Skip to content

Configuration

Configuring and submitting a streaming pipeline is significantly different whether done in Kubernetes or within Docker.

Within Docker, Controller and Worker containers must be configured and managed manually, either with Docker, Docker Compose, or a similar container management system.

Within Kubernetes, deployment and installation is greatly simplified through a Helm chart which installs the Stream Processor Coordinator (a Kubernetes Operator) into a cluster which accepts streaming jobs through a REST API. Being an Operator, the Coordinator will configure and launch all required Kubernetes workloads and resources.

Docker

Pipelines within Docker can be configured using a combination of environment variables and YAML configuration.

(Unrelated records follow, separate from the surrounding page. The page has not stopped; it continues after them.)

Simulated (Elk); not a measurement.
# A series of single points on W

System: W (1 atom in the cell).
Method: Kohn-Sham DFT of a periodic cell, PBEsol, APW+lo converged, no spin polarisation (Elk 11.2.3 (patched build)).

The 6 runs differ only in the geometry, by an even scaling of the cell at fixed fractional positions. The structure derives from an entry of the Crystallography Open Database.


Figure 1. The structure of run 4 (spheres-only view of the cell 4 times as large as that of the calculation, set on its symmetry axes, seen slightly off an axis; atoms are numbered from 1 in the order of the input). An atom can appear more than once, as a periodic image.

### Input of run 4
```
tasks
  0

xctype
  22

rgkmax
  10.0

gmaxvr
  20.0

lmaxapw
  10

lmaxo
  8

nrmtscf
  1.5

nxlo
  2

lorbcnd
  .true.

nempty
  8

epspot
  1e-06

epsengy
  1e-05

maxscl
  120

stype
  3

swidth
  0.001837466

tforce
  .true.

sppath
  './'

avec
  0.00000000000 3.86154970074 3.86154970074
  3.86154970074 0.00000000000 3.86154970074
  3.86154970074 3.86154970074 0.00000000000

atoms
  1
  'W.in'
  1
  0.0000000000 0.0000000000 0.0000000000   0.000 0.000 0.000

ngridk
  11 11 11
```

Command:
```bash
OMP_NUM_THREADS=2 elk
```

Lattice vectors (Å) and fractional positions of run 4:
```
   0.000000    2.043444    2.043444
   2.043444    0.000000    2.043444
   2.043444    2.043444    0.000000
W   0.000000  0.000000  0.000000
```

User code for streaming pipelines can either be embedded into the YAML configuration, or mounting a directory containing the user code and setting the path to the pipeline q file with the KXI_SP_SPEC_PATH environment variable.

See Running for information about running with different configurations within Docker.

YAML configuration

Each field of the YAML configuration can be overridden by environment variables. If all fields of the YAML configuration are overridden this way, the YAML configuration file itself is not needed.

If present, the configuration must contain an id field as well as a settings field, itself containing a minWorkers field.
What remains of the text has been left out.